For the love of the subcontinent

For the love of the subcontinent

M
elbourne: Eshan Arya, PhD scholar at La Trobe University and a lecturer has been staying long enough in Melbourne to imbibe its multicultural ethos. Having just founded the UPS (United and Peaceful Subcontinent), a not for profit association, Arya says the association’s aim is to promote love and peace. On Wednesday, UPS launched their first flashmob to send a vibrant message across social media to all viewers across the world. He shares his views with the Indian Weekly.

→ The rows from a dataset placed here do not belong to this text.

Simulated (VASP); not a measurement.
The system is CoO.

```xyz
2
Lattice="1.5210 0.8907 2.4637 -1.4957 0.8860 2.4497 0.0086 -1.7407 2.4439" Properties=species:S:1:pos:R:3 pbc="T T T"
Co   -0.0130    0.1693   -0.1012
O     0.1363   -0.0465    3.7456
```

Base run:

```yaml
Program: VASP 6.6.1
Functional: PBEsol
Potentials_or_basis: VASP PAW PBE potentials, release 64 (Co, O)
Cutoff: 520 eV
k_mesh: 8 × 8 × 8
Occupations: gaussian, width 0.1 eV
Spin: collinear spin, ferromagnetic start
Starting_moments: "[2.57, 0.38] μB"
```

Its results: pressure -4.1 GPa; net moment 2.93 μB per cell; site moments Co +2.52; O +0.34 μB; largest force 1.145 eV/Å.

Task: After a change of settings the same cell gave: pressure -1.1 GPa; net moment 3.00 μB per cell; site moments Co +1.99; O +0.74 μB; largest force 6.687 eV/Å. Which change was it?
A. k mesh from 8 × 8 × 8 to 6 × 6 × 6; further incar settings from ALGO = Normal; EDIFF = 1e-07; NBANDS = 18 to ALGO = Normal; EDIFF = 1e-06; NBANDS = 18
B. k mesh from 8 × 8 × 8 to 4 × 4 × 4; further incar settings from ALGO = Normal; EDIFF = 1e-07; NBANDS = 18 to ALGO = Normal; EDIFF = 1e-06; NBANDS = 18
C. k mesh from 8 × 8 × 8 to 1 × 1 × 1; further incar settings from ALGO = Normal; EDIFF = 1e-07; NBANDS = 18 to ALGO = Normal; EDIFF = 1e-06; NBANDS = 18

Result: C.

What was the idea behind UPS
I have been in 19 countries and whenever I have travelled, I noticed how South Asians in neutral lands behaved differently than those residing in their respective South Asian country. I observed this difference at a higher level when I arrived in Australia eight years ago. In Australia, migrants and students from the subcontinent i.e. India, Pakistan, Sri Lanka, Bangladesh, Nepal, Bhutan and Maldives, live together, attend festivals together, eat together and also find life partners among the community. This unity and family-like treatment despite their diverse backgrounds showcases how e South Asians from the subcontinent have not carried the political and historical luggage with them while migrating to Australia. That is when I formed UPS INC. (United and Peaceful Subcontinent) a not for profit association in Australia, where South Asians in Australia would promote peace in South Asia. At present I am the founding president of the association. Being a lecturer at La Trobe University, I encourage my students to proactively contribute their views and ideas towards this project.
UPS Inc. is a one of a kind and first of its type organisation in Australia. There are many existing associations, clubs and organisations working towards community projects for isolated countries within the subcontinent or Asia in general, but UPS is the first to target peace and harmony through various community projects and campaigns for the seven nations of the subcontinent. UPS specifically uses the term ‘subcontinent’ as it refers to the geographical and political array of seven nations in South Asia. Afghanistan is the only nation in South Asia not falling under the ‘Indian Subcontinent’ or the ‘Subcontinent’. In the future as the scope and resources of UPS increase, it would be willing to include Afghanistan under its wings.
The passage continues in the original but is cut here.